Actually, that isn't true.
The book on the left illuminated my life.
Well, that isn't exactly true, either.
The book on the left took the summers of my childhood, spent on the gulf coast, and put them in the context of a larger world of aquatic (and terrestrial) life.
I spent a good portion of every summer on the coast of Louisiana. Since then, I have been to prettier beaches. I have seen clearer water. I have enjoyed more pleasant weather.
But I haven't experienced an ecosystem anywhere like that of the north gulf coast.
Sure, the sand is brown and the water matches. The surf shops are all adorned in faded neon and they do more business in cast nets than board wax.
But I've watched crabs swarm into traps. I've dragged a net through algae coating a tire and caught a hundred red-and-white striped shrimp at a pass.
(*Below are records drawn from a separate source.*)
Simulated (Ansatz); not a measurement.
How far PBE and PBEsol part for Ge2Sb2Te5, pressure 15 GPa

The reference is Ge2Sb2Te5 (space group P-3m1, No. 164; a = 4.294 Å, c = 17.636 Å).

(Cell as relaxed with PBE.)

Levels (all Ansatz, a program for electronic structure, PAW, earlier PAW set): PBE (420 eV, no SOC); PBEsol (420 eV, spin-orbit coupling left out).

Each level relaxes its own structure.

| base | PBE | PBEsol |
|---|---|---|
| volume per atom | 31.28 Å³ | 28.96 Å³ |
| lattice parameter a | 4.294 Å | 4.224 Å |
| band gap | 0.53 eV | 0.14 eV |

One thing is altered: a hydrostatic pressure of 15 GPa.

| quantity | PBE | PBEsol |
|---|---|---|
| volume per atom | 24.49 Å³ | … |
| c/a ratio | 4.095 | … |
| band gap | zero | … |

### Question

I've seen porpoises chase schools of fish and been on the docks to see huge shrimp boats dump tons of fresh seafood into ice-filled metal tubs.
And I've walked the beach at night and seen the lights of the oil rigs far closer than the horizon.
My grandfather used to take me out to them on his boat. We'd leave before sunrise and ride forty miles out to tie ourselves to one or another of them to fish. He would check the current and the wind to make sure we were on the side not about to get smashed into a pylon and we would drop our lines a mile down and wait, sometimes sitting in water as smooth as glass and other times in eight-foot swells. The fish seemed especially prone to going after our squid bait just before a storm.
We would very often pass oil tankers making their ponderous ways between the rigs.
I remember a couple of visits to the beach where I didn't find tar stuck to the bottom of my feet afterwards.
On the gulf coast, this is just the way it is.
No system is perfect. The oil companies have done a pretty good job overall at containing most of what they pull up from under the floor of the gulf.
I do notice that with BP's latest explosion they seem more concerned with reclaiming as much of the lost crude oil as possible and that seems to be delaying the clean up an awful lot longer than they should be allowed to delay.
I've seen the culture that has been built up around the seafood industry on the gulf coast. There is a respect for nature there which isn't based in what they heard on NPR or saw on Animal Planet, but on how they live. I also know that the catches have been declining for decades and that a single bad season can send a lot of boats into foreclosure and end a lot of multi-generation businesses. They have closed parts of the gulf for fishing in reaction to the oil spill already. If this oil makes its way to the wetlands the fish and crustacean population will be impacted for decades. There isn't a fine BP can pay that will fix it.
I've read all of Jack Rudloe's books. He lives on the gulf coast, an environmentalist among people who would never call themselves that but who share the same core reverence for nature.
It would be good if we all shared it.